A new steam generator makes its way though the San Onofre State Beach Campground… (Don Bartletti, Los Angeles…)
Southern California Edison officials said that they are now seeing the same unusual type of wear on steam generator tubes at both of the San Onofre nuclear plant's reactor units, which have been shuttered for months.
Officials found excessive wear in recent months on more than 300 tubes that were installed as part of the $671-million replacement of the plant's four steam generators. The new steam generators, manufactured by Mitsubishi Heavy Industries, were installed within the last two years, which made the rate of deterioration startling.
What was even more unusual was the type of wear. U.S. Nuclear Regulatory Commission officials said the tubes in Unit 3 were vibrating excessively and rubbing against each other. Initially, they said that the wear at Unit 2 appeared to be different.
But in a statement Wednesday, Edison said that during its ongoing testing it had found additional wear in Unit 2 of a type that is "similar to the type of wear that was seen in Unit 3, but at a very low level."
San Onofre has been out of commission since Jan. 31, when a tube in Unit 3 began leaking a small amount of radioactive steam, which brought to light the tube issues.
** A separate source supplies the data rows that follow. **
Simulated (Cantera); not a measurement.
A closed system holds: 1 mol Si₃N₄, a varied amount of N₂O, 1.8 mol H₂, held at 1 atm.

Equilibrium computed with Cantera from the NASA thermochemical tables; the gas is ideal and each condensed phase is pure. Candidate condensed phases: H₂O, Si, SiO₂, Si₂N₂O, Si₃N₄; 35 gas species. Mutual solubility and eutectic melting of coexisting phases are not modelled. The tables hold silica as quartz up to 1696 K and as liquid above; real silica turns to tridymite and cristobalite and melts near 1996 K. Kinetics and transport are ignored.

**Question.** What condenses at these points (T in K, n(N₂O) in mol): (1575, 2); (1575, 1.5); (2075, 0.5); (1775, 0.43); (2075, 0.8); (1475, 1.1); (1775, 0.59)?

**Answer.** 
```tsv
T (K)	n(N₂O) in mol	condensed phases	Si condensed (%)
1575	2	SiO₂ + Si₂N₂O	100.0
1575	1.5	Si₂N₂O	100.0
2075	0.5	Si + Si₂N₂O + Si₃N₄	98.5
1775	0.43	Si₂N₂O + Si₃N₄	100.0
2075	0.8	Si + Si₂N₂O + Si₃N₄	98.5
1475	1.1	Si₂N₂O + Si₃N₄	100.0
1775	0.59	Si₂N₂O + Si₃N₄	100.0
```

The NRC has prohibited the plant from firing up the reactors until the cause of the wear is understood and fixed. Commission Chairman Gregory Jaczko toured the plant last week along with Sen. Dianne Feinstein (D-Calif.) and Rep. Darrell Issa (R-Vista).
Jaczko assured reporters, anti-nuclear activists and local elected officials that the plant would remain shut down until the problems in both units are resolved.
California energy officials, meanwhile, have begun taking steps to implement contingency plans on the assumption that the plant may be down through the summer, when energy demand spikes.
A key component of the plan is temporarily bringing back online two retired generating units at the AES natural gas power plant in Huntington Beach.
Eric Pendergraft, president of plant operator AES Southland, said the company is working with regulatory agencies to make sure it has authorization to restart the units, and then will need to make some repairs, including fixing holes in the boilers and severed electrical connections. He projected the units would be back in service in about a month.
Officials are also trying to hasten transmission line upgrades, coordinating with large energy consumers like military bases, and preparing a campaign to convince consumers to conserve.
Officials have not said what they think is causing the wear. Advocacy group Friends of the Earth released a report last month arguing that design changes in the new steam generators led to the issues, and they put out a second report Thursday alleging that a series of changes made in order to add 377 more tubes to each steam generator led to the excessive vibration and degradation of the tubes.